An employee must be given the statement within two months of starting work. If an employee is required to work abroad for longer than a month before then, the written statement must be given before the employee goes abroad.
The following information must be contained in the written statement:
- The names of the employers and the employee;
- The date when employment began (and if different, the start of the period of continuos employment);
- Wages or salary and the intervals at which they are paid;
- Hours of work;
- Holiday entitlement;
- Entitlement to sick leave and pay;
- Pension arrangements;
- Entitlement to notice periods – employer and employee – for termination of employment;
- Job title or brief description of job;
- Where not permanent, the period for which employment is expected to continue or, if a fixed-term contract, the end date;
- Place of work, or indication of this and employer’s address if an employee is required or allowed to work at more than one location; and
- The existence of any collective agreements that directly affect the employee’s terms and conditions.
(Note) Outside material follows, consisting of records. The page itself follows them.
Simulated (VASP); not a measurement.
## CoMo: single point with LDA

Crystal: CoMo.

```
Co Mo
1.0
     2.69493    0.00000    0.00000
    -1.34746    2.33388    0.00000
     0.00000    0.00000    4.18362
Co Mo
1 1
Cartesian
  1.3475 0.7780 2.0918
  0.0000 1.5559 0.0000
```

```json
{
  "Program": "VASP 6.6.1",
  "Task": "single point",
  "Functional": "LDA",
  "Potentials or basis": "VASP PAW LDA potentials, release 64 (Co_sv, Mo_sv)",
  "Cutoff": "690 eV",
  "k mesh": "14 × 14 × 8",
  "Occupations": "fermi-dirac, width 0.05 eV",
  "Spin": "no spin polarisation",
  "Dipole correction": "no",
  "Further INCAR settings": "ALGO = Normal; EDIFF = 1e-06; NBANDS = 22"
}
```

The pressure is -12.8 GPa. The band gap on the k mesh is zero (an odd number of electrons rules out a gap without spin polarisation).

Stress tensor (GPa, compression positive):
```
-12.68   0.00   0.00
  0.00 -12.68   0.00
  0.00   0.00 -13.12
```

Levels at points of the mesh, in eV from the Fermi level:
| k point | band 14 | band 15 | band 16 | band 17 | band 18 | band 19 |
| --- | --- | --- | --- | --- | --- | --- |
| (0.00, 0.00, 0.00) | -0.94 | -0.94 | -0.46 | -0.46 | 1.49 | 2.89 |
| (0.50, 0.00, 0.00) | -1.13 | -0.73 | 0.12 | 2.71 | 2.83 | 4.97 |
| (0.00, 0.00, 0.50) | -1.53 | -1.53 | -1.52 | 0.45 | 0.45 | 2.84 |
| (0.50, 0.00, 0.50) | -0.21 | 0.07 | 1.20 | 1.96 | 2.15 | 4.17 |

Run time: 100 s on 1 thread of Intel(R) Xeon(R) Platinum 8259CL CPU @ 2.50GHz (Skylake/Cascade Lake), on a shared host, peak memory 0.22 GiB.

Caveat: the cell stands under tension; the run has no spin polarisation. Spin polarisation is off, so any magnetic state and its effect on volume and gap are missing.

State pensions and discipline
In addition, the written statement must include a note:
- Stating whether the employee is contracted-out of the State Earnings Related Pension Scheme (SERPS) for that employment; and
- Giving details of disciplinary rules, and the procedures by which employees can raised a grievance about employment. Employers with fewer than 20 employers need give only the name (or job title) of the person the employee should contact if dissatisfied with any disciplinary action taken, or to raise a grievance.
Where an employee is normally employed within the UK but sent to work abroad for longer than a month, the employer must provide a written statement of:
- The period of overseas employment;
- The currency in which the employee will be paid;
- Any additional pay or benefits (such as a location allowance); and
- Provisions relating to the employee’s return to the UK.
Reference to documents
Generally, the specified information must be contained in the written statement itself. In limited circumstances, the statement can, however, refer the employee to other documents for details of:
- Sick leave and pay;
- Pensions and pension schemes; and
- Disciplinary rules.
The documents to which the employee is referred must be easily accessible to the employee. Similarly, for details of notice periods, the employee can be referred to the law or an easily accessible collective agreement.
Changes to particulars
Employees must be given notification about any changes that are made to written particulars as soon as possible and no later than one month after they are made. Notification must be in writing but need not be by personalised letter: it is sufficient, for example, to give each employee a photocopy of a notice detailing the change.
In most cases the change must be set out explicitly in the written notice. In the case of sick leave and pay, pensions, and disciplinary rules, however, the notice may refer to other documents, provided these are easily accessible. Similarly, employees may be referred to the law or a collective agreement when changes are made to notice periods.
Change of employer
In normally circumstances, where there is a change of employer, employees must be given a new and full written statement of particulars within two months of the change.
However, if only the name of the employer changes – without any change in the identity of the employer – or if the identify changes but the employee’s continuity of employment is maintained (for example, in transfer of undertakings) a new statement is not required. In these cases employees must still be given written notification of the change.
Complaints and questions
Employees who think that they have not been given a written statement of particulars, or notification of changes, may refer the matter to an employment tribunal. Ex-employees can take the same course of action up to three months after the end of their employment.
If a question arises about the accuracy or sufficiency of the particulars, either the employee or the employer may refer the question to an employment tribunal.
It is unlawful to dismiss an employee who tries to enforce an entitlement, which the employee thinks he or she has, to written particulars. An employee sacked for this reason may make a complaint of unfair dismissal to an industrial tribunal, regardless of length of service.